Tag Archives: Lost

A two-year-old lost in the woods

I have a bad habit of filling my day way too full. My view of time is totally unrealistic. A task that takes an hour, I seem to think takes about 15 minutes. I tell you this as a background for my next story.

I had exactly 1 hour. It was to be both my lunch break and my chosen time to mow the lawn. At this stage, we didn’t own a riding lawn mower, but thankfully we had a self-propelled push mower. (In college, I actually used a hand mower with no engine at all, the real oldie kind.) The only problem was that it was very hard for this delicate gal to start our mower. I don’t exactly have great arm strength!

So, I gobbled down a quick sandwich and headed to the yard. It took me at least 10 minutes to get the mower started and I was already sweaty. Our yard loomed quite large at that moment. I started mowing in rows, back and forth, back and forth, praying as I went, “Please God, let me get this finished. You know that it is supposed to rain this afternoon. I promised to have this done. I have a meeting that I have to be ready for and I really just need this all to work.”

I have no idea how long my prayer went when I heard a sound from the woods behind me. It was a lady’s voice calling, “Jeffrey, Jeeeffff-reeeey, where are you?” I see her coming out of our woods. She looks like a regular Mom, so I am not too afraid, but I immediately start praying, “Dear God, please don’t make me stop and help her. I mean, how I am going to get this mowing done? I don’t know if I will ever get this silly old mower started again. I really don’t have time for this.”

But as I say those words, I realize how futile it is to ignore God. I turn off the mower and ask her if I can help her. She tells me that her friend’s two-year-old son has wandered off from a playdate down the block. There were a group of moms and toddlers meeting for fun, and Jeffrey managed to take advantage of this and go on an adventure. Her face screams the panic that she feels.

I tell her I will help. I immediately say, “Did you check the cars?” I don’t know why I say this, but I do. She says, “Yes, we did and didn’t find him.” I ask, “Did you look under furniture?” She gives me a bewildered look. I explain, “Sometimes, my toddlers liked to find a small space and curl up and fall asleep. Those places were not always easy to find or were not places I would have thought they would see as comfortable.” She tells me she is going to head back to the playdate house, which she points to as she leaves. I start calling all my neighbors who are home during the day and get them looking with me. I see two police cars arriving on the scene. Oh boy, this is not looking good.

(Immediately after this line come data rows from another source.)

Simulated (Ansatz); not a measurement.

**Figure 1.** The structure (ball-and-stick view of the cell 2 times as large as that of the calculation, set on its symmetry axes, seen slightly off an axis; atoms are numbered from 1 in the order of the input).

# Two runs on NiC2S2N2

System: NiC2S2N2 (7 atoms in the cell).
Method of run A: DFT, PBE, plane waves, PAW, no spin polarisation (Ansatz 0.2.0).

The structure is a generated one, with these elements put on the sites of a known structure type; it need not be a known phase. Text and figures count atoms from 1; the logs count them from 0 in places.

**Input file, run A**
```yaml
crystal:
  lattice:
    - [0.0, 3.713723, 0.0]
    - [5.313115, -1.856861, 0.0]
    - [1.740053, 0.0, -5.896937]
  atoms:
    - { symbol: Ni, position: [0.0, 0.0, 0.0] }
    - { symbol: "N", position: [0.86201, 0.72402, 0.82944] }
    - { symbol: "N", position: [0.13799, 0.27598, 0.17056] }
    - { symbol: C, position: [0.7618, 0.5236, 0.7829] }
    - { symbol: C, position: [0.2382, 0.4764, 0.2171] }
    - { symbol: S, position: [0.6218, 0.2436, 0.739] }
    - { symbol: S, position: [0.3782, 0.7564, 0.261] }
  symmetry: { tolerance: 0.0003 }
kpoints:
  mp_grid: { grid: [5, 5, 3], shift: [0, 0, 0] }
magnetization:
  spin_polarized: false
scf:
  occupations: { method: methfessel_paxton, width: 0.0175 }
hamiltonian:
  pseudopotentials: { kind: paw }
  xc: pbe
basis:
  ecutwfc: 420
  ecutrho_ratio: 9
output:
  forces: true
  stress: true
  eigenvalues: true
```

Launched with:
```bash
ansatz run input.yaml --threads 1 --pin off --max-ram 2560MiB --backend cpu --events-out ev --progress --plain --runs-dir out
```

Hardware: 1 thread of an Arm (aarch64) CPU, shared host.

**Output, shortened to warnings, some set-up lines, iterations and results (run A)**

I head towards the house where the toddler had been playing. I start looking at our neighborhood from the eyes of a toddler. Yes, definitely headed this way because of the cool play set in that backyard. No, didn’t venture there, too deep of a gully. Maybe headed up this way. I feel like Sherlock Holmes, but look like a sweaty, grass-covered mess. Just as I am seeing all the acres and acres of common ground woods that would be a lost child’s nightmare, I notice a grandfatherly-type neighbor walking from behind his house holding the hand of a two-year-old. “Jeffrey, ” I think to myself. Just then, I hear his Mom, “Oh Jeffrey, dear boy!” as she comes running up the hill from the direction of the house where they had been playing. Tears fill my eyes as I watch this reunion.

Later, I heard the rest of the story. Jeffrey apparently had been going in and out of the house along with all the other kids. However, when the kids ran inside to get lemonade, he took off in the other direction, unbeknownst to the adults. He found his way into the garage of the neighbor three doors up the hill. That neighbor, who was in his early 70s, had come home for lunch with his wife. Imagine his surprise when he got into his car to go back to work, and found a little two-year-old boy in the back seat! (Remember when I said, “Did you check in the cars?!”) I happened upon the scene as the elderly neighbor was walking down his driveway to find Jeffrey’s Mom.

Little Jeffrey was returned safe and sound! And yes, I was able to finish my lawn. I called and had to cancel my meeting. The rain held off just long enough for me to finish, thank God!

 

 

A Puppy and His Freedom

Freedom is a wonderful gift, but it can be very dangerous. This thought reminds me of one morning when I went to let our new puppy outside. The beginnings of dawn were hinting through the woods as I cracked open the door while leaning over to grab his leash. Our puppy who had sighted some deer slipped between my legs and into freedom! Away he went, chasing the deer as fast as his short puppy legs could follow.

I let out a gasp, as my youngest child, rubbing her eyes, came into the room and saw her puppy running away. She began to cry, “Mom has lost the dog! We’ll never see him again!” Each cry, getting louder, and soon all of my children gathered, crying and upset. Since my husband was out-of-town for work, I told them to quickly get dressed and we would drive the neighborhood and find our puppy. Meanwhile, I put a big coat over my pajamas and ran outside to the woods. I started yelling, “Come on, pup, come back home!” and clapping and whistling very loudly. I’m certain the neighbors were loving me at this point.

I understood why my puppy wanted his freedom, but I also knew he had no idea what dangers were out there for him. This “freedom” wasn’t true freedom. It was the dangerous kind. And all I could do was pray and hope and yell.

Just as I was turning to head inside, I heard something. It started quietly, then grew louder. It was our puppy whining like a lost child! I will never forget that sound. It was so forlorn and sad and puppy-ish. I could imagine how he looked, sitting on his little bottom, crying his heart out in the middle of the woods. I imagine that’s how God sees us at times. We choose to seek “freedom” at all costs, never stopping to understand what true freedom is, and at what cost it was bought. Then when we get lost, we are just like little puppies crying for help.

The children joined me outside to help call our little pup back home. He came running and hopping and jumping, but we all ran to meet him halfway because our love for him was so great and we didn’t really care that the woods were muddy and that it was freezing cold outside. He was lost and we just wanted him home.